Share your dilemmas and get honest opinions from other Mumsnetters.

To sometimes get bored of small talk

28 replies

Chilliplantbox · 02/03/2015 22:05

I find this particularly grating at work and especially if I'm stressed, as I get so impatient!

I work in a large organisation, and find myself answering and asking the same questions over and over throughout the week. How was my weekend. What have I got planned for the weekend. Isn't it lovely now the days are getting a bit longer. How tired we all are. What is for lunch. What is on TV tonight. How the weekend wasn't long enough.

While small talk undoubtedly has its place, I just don't know why my attempts at Big Talk (hobbies, philosophy, just even something slightly out of left field or a more controversial opinion, or as a last resort some slightly interesting current issue in the media) is so abhorrent to most people I talk to. I normally get a gasping-fish face and either a change of subject or a complete rebuttal.

Occasionally I have the most wonderful long conversation with someone where we can share our interests completely candidly, but these opportunities seem so few and far-between, and I want to feel more fulfilled socially :(

Do people just do small talk because we're so time-restricted in our interactions now? Or are we scared of going a bit off-piste? I desperately want to understand! Sometimes, I see a colleague and just want to shock them into saying something original. Sometimes it works - but mostly they just look distraught!

OP posts:
Chilliplantbox · 02/03/2015 22:48

I would quite like a new opener for small talk to be, instead of "how are you", "are you feeling chatty today?" then if you say yes, they can do the usual banal crap and you won't mind and might even take part, or if you say no, then it's up to you to start something a bit more interesting, or just say nothing at all, and it would be perfectly socially acceptable.

I am such a fascist at times.

OP posts:
Chilliplantbox · 02/03/2015 22:54

Actually I can pretty much tell when a friendship has run its course, when we just end up small-talking at each other every time we converse. Any big talk doesn't work because our interests and maybe even views on life have diverged.
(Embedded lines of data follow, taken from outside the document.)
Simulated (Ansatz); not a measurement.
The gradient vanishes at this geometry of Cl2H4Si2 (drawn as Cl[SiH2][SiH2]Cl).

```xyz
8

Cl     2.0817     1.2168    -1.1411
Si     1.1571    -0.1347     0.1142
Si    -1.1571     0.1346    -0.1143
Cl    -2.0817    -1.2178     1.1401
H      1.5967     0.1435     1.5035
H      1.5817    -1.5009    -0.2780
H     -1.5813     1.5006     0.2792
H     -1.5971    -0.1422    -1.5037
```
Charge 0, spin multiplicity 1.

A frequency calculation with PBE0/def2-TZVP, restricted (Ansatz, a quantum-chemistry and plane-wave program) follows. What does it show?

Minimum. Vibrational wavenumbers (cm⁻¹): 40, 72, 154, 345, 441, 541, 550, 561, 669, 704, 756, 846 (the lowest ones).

Similarly maybe that's how I can tell if someone will be a friend or not eventually, because of how much we engage in deeper conversations and swap opinions and stuff. It obviously means we have things in common if we can get beyond the polite.

OP posts:
hiddenhome · 03/03/2015 00:01

I hate the thing where people ask how you are and you have to say "fine", then you have to ask them the same thing and they say "fine" Hmm so bloody scripted and a total waste of time.

People being interviewed on the radio are doing it now. Totally pointless.